Commenting on the RBI’s monetary policy stand, Vikas Garg, Joint Managing Director, Ganga Realty, said, “The decision to keep the repo rate unchanged is along the expected lines. The inflation rates have plummeted and demand for housing and commercial realty segments continues to rove in an upward growth trajectory. We welcome the RBI’s monetary policy on repo rates as they have factored in the economic scenario, variables, and possibilities and taken a praiseworthy decision. It will churn out good results for the real estate sector.”

The RBI has maintained the status quo of the repo rates by reaffirming its stance of “withdrawal of accommodation”. Following a series of six consecutive hikes, the central bank has adopted a flip-flop in its policy stance taking into account the tamped-down inflation rates.
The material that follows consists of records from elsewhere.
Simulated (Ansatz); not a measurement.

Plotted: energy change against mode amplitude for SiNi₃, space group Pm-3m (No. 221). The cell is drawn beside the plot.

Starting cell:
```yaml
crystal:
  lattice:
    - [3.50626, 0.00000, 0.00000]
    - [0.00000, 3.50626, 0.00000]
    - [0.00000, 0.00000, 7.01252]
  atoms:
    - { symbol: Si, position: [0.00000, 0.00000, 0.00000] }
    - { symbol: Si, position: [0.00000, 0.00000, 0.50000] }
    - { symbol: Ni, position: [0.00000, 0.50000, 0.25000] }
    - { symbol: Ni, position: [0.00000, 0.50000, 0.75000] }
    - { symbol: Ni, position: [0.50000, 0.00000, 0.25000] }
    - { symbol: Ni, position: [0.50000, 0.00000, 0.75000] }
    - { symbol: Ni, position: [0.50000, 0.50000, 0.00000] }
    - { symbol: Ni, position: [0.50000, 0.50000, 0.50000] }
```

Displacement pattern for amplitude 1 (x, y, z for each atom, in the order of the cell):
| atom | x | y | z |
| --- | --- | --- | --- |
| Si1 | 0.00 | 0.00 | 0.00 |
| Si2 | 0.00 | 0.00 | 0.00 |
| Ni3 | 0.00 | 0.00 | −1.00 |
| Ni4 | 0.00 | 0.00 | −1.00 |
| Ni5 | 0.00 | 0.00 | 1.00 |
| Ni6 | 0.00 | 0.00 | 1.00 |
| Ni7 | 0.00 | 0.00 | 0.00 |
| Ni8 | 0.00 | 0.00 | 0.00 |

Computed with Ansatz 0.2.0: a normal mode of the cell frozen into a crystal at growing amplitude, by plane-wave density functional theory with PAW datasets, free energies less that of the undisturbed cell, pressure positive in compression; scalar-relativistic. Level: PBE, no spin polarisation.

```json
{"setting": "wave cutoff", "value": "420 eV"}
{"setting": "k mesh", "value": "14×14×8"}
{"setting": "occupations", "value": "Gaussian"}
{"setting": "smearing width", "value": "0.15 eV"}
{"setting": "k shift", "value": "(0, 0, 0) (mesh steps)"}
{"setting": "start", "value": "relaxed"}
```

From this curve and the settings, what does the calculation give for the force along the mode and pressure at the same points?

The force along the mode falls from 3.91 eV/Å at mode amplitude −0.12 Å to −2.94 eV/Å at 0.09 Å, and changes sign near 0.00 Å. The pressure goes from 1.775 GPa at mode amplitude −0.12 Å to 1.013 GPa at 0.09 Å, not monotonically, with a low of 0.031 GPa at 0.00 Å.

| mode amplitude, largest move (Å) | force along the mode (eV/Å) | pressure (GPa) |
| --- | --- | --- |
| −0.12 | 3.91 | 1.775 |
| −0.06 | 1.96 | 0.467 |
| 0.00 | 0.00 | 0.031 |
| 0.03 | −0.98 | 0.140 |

Talking about his reaction, Saransh Trehan, Managing Director, Trehan Group, said, “Maintaining the status quo of repo rates will also play an important role in holding the home loan mortgage rates. The residential real estate demand has been rising with record-breaking home sales, especially in the National Capital Region. The decision will help in keeping the property demand buoyant and also motivate new homebuyers to invest in real estate markets. We hope that the decision helps in consolidating the Indian economy, lowering inflation rates, and achieving the FY24 GDP growth forecast of 6.5%.”

Most experts are of the opinion that RBI is most likely to stick to its stance until there is an upswing in inflation rates until there is an upswing in inflation rates. The real estate experts have also commented that they are hoping for a rate reduction in the next review meeting to bolster consumer demand.